Big U.S. market makers, including Jane Street Capital and Ken Griffin’s Citadel Securities, would most likely be among the firms tapped, the news outlet said. Amsterdam-based Optiver may also be among the companies China is eyeing to help it make its markets more efficient.
The country’s exchange-traded fund business has surged, with its assets nearly tripling to $510 billion over the past two years thanks to investments from government bodies, Reuters said. While China has sought to develop its own market makers, older firms like New York-based Jane Street and Miami-based Citadel have the experience that the country needs, sources told Reuters.
Market makers help smooth equities trading by facilitating trades—buying and selling shares—between large banks and institutions to ensure efficient markets. They also help reduce costs associated with trading, according to Citadel's website.
Trade War Intensifies
Still, the escalating series of tariffs the U.S. and China have imposed on each other recently may dampen China’s enthusiasm for bringing in the U.S. firms, the sources told Reuters.
Both companies recently undertook measures to boost their China presence. Citadel earlier this year applied to start a securities brokerage in the country and recently hired a former official with the Chinese Securities Regulatory Commission to develop its business in that country. Jane Street has expanded its Hong Kong offices and plans to add 40 workers to its 400-strong workforce there, Reuters said previously.

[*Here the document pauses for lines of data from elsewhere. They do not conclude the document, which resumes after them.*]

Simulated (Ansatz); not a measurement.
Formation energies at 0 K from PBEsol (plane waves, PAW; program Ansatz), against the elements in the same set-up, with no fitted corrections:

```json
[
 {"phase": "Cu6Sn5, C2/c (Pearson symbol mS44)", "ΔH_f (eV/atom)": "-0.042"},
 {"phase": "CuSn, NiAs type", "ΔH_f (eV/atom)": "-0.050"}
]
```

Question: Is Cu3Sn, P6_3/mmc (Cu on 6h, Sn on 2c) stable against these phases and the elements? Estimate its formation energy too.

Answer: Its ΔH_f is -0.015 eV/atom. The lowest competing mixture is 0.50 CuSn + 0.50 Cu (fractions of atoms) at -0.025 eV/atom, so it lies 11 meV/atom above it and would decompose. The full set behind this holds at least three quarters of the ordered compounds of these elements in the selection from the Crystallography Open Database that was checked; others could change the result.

None of the cited companies, nor the China Securities Regulatory Commision, provided comments to Reuters.
China ETFs Rise
At the same time, China has been buying ETFs to support its markets, Bloomberg reported. A record $24 billion was invested in the market last week, mostly into ETFs favored by the country’s so-called national team, the news agency said.
Source: etf.com data
China-focused ETFs are rising today with the $5.9 billion KraneShares CSI China Internet ETF (KWEB) surging 4.1% and the $5.6 billion iShares Trust China Large-Cap ETF (FXI) adding 2%. KWEB has dropped 15% this past month, and investors pulled $1 billion from the fund last week.